SONAR ~ Black Light

sonar_black_lightEbbing bass rumbles and guitar atmospherics commence Black Light, before dueling harmonic lines enter and a kick-and-bass rhythm jabs in bars of 5s and a 3. This time signature endures for the next seven minutes while the track evolves in small yet regular increments – a rim click enters in the fourth minute, a guitar riff in the fifth; the rhythmic pace increases in the sixth, and the key drops in the eighth. By its close, “Enneagram” is clamourous and frenetic, but still somehow controlled and restrained – a machine with myriad cogs, levels and belts whose individual noises and movements cumulatively create something exacting.

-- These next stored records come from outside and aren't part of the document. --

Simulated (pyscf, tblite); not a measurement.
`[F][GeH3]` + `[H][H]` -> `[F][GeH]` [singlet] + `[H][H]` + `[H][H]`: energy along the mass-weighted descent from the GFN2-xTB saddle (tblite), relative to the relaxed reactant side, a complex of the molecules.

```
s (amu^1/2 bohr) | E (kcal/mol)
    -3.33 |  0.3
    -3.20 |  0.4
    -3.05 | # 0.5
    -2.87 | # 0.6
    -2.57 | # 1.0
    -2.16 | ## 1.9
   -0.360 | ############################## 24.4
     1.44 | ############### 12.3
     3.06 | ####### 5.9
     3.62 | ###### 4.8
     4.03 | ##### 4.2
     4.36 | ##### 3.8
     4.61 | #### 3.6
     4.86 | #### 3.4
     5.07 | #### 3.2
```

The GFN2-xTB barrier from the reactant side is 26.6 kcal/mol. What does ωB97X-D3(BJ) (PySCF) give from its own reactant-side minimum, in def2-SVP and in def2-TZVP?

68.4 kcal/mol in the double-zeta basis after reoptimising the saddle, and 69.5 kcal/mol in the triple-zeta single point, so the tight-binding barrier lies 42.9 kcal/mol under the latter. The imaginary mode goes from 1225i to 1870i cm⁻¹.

Now on their third LP, the ‘sonic architects’ in SONAR employ a deliberately reductive style of composition, adopting the premise that simple ideas organically generate complexity. The four musicians regulate many aspects of their playing, eschewing 4/4 rhythms, ignoring all effects but reverb, and tuning guitars to tritones. Furthermore, the two guitarists limit their chords and melodies as far as possible to the harmonics of their alternative tuning. It’s a whole-band equivalent of a prog rock drummer realising that the gong and third floor tom might be straying into excess, and stripping back to a three-piece kit. ‘Self-imposed limitations can give you a surprisingly strong sense of freedom,’ so explains founder Stephan Thelan, who studied music with King Crimson’s Robert Fripp. A paradox, arguably; a truism, certainly – musicians and indeed people in all walks of life yearn for choice, but are often paralysed by it.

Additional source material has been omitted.